I’d rather the county

                put one of its outlaw guns

                              to my head

                                             and pull

                the trigger

                                   than lever after lever

behind a pleated, plastic curtain,

                              all that election-night red

                on the map

                              screened through

my bloodshot eyes

                 when I told my body

never to let me

                              bleed like that again.

And I regret that I can’t

                   keep my pledge of allegiance.

And I regret that any rope

                              cast my way

                   slithers

                              through my hands, burning

red rivers like the poisonous

                                         black snake

                              that bores through North Dakota

threatening

                   the land’s indigenous skin

                              and ancestral prayers.

And where am I now?

                 I can’t find the one I love

                              in a crowded hall

                 when I most need a head

to land

                  on my shoulder –

                              not a head

riddled with bullets,

                  dead and unthinking,

not one or forty-nine

                  blindsided at an Orlando dance

club in June,

                              not one or too many

                  and counting

slabbed in county morgues

                              with police bullets lodged

in their backs.

                              The weight of these dead

                   is too much

                              for my shoulder.

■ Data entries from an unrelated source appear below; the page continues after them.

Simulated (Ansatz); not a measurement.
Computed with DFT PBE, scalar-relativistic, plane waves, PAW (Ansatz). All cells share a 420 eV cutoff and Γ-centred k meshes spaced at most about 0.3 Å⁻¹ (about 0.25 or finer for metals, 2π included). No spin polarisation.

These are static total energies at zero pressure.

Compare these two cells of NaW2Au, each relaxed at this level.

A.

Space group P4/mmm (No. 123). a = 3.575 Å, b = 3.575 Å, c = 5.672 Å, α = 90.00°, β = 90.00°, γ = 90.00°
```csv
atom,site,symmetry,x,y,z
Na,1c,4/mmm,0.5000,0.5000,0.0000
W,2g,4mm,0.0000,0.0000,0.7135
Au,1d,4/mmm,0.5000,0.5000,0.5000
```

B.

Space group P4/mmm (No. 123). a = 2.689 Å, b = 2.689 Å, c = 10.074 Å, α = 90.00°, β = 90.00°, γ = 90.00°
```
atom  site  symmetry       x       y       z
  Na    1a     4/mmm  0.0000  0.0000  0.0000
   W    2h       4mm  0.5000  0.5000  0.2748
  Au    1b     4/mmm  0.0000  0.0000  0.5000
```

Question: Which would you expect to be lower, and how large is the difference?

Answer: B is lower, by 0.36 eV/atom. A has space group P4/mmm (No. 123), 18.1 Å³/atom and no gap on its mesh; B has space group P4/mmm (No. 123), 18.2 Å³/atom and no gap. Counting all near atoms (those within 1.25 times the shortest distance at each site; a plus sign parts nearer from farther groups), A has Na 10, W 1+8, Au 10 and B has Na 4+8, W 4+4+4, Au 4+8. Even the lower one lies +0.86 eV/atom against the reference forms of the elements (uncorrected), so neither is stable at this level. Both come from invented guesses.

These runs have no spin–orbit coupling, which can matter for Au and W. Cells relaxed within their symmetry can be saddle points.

And isn’t this irrational?

                              And isn’t this

                   granting a grand gift

                                                         to fear?

And now she

                              who staunched

                   my bleeding

may feel the cold-case need

                              to stay away

from my bed.

                   And now any hand I extend

to invite her closer

                              feels nullified

                   by sixty-million pairs of eyes.

They boycott my sequels.

                              They steal

                   my lunch money.

They break

                  my Partridge Family thermos

                              in the back of the bus.

And so what if all this

                              sounds

                  like overblown despair?

If I can’t kiss my way

                  to shatter the glass sky

without having

                              the neighborhood kid

                 throw a soda bottle at my head,

if I can’t criss-cross

                              every inch of this county

                 that is her body,

                              if I fear the loss

of that freedom in broad

                  strokes of daylight,

             then let me be

clear:

             despair it is.

                              But despair is just

one bus stop

               on this long ride home. And

                              I won’t stay

shattered here

                              for long.

Created: November 11, 2016

Age: 52

State: Washington

 

Sandra Yannone grew up on the coast of Connecticut with a daily view of Long Island Sound. Her poetry and book reviews have appeared in numerous journals including Ploughshares, Prairie Schooner, The Gay and Lesbian Review (Worldwide), Women’s Review of Books, Calyx, and Lambda Book Report. Her poem “Requiem for Orlando” was featured in the August 2017 special issue of Glass: A Poetry Journal responding to the Pulse nightclub shootings. Currently, she is Member of the Faculty and directs the Writing Center at The Evergreen State College in Olympia, WA.

FACTS

by Samantha Stone
 

FACT: There are smart, educated, caring Americans who voted for Trump, millions of them. For the record, I was not one of them. There were tens of thousands who have hate in their hearts who also voted Trump.

 

FACT: If you are shocked by the results it's because you weren't paying attention to the signals around us. The polls have been wrong for the entire campaign.

 

FACT: Independent supporters did not lose the campaign for Clinton. You only have to look at Senate and House races to know the campaign was simply lost.

 

FACT: America should be scared, not because Trump won, but because hate in so many forms, thinks they were elected tonight.

 

FACT: Telling our children and our friends not to be afraid makes us feel better but does nothing to prepare them for the real hate that exists at home and abroad.

 

Those are the facts. Now it's time to act on them.

 

Stand by your neighbors. Reassure them our community is open and accepting even if you feel like a lone voice.

 

Reject hate wherever you see it and do it with respect and honor. Move America forward as a nation by paying close attention to local elections.

 

Hold our elected officials accountable to administrate with dignity. Stop sharing the memes, nasty tweets and divisive commentary. Set an example for our elected leaders and media to follow.

 

Be open to compromise. The election is over but governing has just begun. We set the tone. Each and every one of us.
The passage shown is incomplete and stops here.